On Sun, Dec 15, 2013 at 9:36 AM, Radu Gheorghe <radu0gheor...@gmail.com
wrote:
Just my 2 cents here:
a lot earlier I came with a proposal go give a REST API that would
basically enable external applications to get messages from a rsyslog
queue:
http://bugzilla.adiscon.com/show_bug.cgi?id=482
With omrest, one should be able to use any programming language to pull
messages from rsyslog. For example, one could write a Kafka publisher (in
any language) that would pull messages from rsyslog and publish to Kafka.

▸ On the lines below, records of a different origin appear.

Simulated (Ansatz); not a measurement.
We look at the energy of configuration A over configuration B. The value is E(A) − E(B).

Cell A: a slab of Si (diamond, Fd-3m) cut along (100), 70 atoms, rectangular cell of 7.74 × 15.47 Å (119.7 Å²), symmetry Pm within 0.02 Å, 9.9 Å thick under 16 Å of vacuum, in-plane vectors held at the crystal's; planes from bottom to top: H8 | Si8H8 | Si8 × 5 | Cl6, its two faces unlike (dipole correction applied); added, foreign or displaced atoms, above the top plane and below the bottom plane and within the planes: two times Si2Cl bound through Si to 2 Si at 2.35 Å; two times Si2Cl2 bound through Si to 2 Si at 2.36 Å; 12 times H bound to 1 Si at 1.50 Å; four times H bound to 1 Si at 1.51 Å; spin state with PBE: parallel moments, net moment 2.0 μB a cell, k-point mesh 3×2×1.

yeah, but it is *considerably* more work to be done. Don't say I don't
like, but 24hrs is really biting here. It's
*a lot* of work (maybe a month of intense work or more). No short term
solution.
I assume this is better than omprog because AFAIK with omprog piping to the
STDIN of a binary there's a tiny OS buffer (a pipe or something? this is
iffy territory for me) that may get full and you may lose messages if the
other app isn't fast enough. That, or you need to implement queues in
your
external program. Which is duplicate work, queues are already in rsyslog.
With omrest (hypothetically), if you need more performance, you just need
to spawn more threads/processes to pull from the queue and push wherever.
Assuming you have the hardware.
Nope, that's wrong. If the pipe gets full, the OS blocks the writer
(rsyslog). That's it. So it's a very simple any easy to use interface. Of
course, it currently lacks features, like to ability to convey error and
suspensions states back to rsyslog. But that's something that could be
fixed with reasonable time.
On the input side, one can already write connectors in any language. Just
make the thing push to any input rsyslog supports. For most use-cases,
rsyslog should pull from that input fast enough to avoid any issues.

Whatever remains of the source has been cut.